As director of this modest classic, Whitworth amazes. The inventiveness of the flawless ensemble, the fluent physical comedy and stop-watch timing are as much a tribute to his fresh vision of the Victorian romantic farce as to this production's fine cast. Incorporating all the major themes that occupied Shaw in his lengthy professional career, the play adroitly sends up both class inequity and sexual sacred cows.
Arms exposes--with neither malice nor cynicism--the ridiculousness of the romantic poseur, and nowhere is this more pithily embodied than in the complex Sergius (William Mark Hulings), a major in the Bulgarian army, beloved of young aristocrat Raina Petkoff (Holly Twyford). The play opens when a Serb army fugitive, Bluntschli (Andy Murray), bursts into Raina's bedroom. Hiding from the Bulgarians, this Swiss mercenary charms the pretentious young patriot, even as she protests her devotion to her fiancé, Sergius.
In Act 2, when peace suddenly breaks out, Sergius and his father-in-law-to-be, Petkoss (Gary Armagnac), return to the family mansion, much to the disappointment of Raina and her mother, Catherine (Michele Farr), both of whom are much more smitten by the idea of their men being heroes than are their men.
Bravo to Whitworth for selecting such a juicily unpolitically correct play, filled with characters for whom cutting a fine figure is tantamount to life itself. To Michele Farr's splendid Catherine Petkoff go some of the finest comic bits of the first half. Both the Gabor sisters and the Marx brothers would have welcomed her into their folds as she juggles simpering coquetry with the spitfire of an infantry commander. Save for the tendency to sound like a young Audrey Meadows, Holly Twyford is superb as the naively arrogant Raina.
Interwoven throughout the sendup of Victorian manners, romantic ideology and nationalist prejudices is a secondary story of the Petkoffs' servants, Louka (a wonderful Maren Perry) and Nicola (Mark Messersmith). In their relationship, Hegel's lessons on how the master is only the equal of his slave are writ wickedly large.
Giving director Whitworth his richly deserved due--this season's utterly successful, wildly funny and ultimately wise production of Arms and the Man belongs to Hulings. His foppish, earnest and (in the most postmodern way imaginable) heroic Sergius eats up the script, shreds the scenery and positively runs away with the show.
To see him assume what he believes to be a picturesque soldierly pose is to behold Dudley Do-Right in the flesh. Hulings brilliantly embodies the double standards, the noble lies, the silliness of soldiering. To hear him vow, "I never withdraw!" is to inhabit that stiff-upper-lipness that is forever, as Shaw knew too well, England.

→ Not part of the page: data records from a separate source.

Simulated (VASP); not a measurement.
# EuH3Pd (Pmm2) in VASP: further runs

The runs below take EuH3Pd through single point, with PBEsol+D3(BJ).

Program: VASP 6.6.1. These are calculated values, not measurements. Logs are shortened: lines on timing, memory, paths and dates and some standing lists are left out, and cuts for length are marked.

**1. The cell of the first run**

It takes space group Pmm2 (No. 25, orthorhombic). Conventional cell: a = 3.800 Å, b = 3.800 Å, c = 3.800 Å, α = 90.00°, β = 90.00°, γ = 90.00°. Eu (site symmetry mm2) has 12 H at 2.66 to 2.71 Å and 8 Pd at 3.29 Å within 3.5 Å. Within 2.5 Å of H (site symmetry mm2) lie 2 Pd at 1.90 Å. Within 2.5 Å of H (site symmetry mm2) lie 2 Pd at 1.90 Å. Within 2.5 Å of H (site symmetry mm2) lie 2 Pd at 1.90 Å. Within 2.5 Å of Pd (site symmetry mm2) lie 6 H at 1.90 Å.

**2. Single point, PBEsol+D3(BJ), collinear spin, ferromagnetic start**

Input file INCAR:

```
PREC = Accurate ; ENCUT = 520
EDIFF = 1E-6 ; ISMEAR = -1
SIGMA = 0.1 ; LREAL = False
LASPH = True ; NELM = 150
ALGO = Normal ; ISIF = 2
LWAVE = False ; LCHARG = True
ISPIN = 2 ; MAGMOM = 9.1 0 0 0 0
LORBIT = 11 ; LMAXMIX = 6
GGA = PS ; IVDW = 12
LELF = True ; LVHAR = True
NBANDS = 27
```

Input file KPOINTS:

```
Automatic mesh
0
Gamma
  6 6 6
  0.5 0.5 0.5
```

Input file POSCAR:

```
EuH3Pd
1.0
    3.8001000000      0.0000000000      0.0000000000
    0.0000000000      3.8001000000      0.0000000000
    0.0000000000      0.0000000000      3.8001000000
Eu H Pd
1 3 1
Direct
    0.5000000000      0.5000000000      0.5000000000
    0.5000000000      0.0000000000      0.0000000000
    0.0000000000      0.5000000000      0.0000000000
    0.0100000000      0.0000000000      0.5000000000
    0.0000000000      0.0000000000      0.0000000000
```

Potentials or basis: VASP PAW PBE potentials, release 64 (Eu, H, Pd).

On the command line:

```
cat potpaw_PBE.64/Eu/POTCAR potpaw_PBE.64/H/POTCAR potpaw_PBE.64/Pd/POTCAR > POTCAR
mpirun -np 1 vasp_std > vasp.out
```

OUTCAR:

And to watch him flinging his agile body all over the stage, wailing that "everything I think is mocked by everything I do," is to understand why the plays of George Bernard Shaw continue to shed light on our human darkness. It is Shakespeare Santa Cruz's good fortune that Whitworth understood that too. Essentially, this is the sort of theater that gives theater a good name. Get thee to a box office!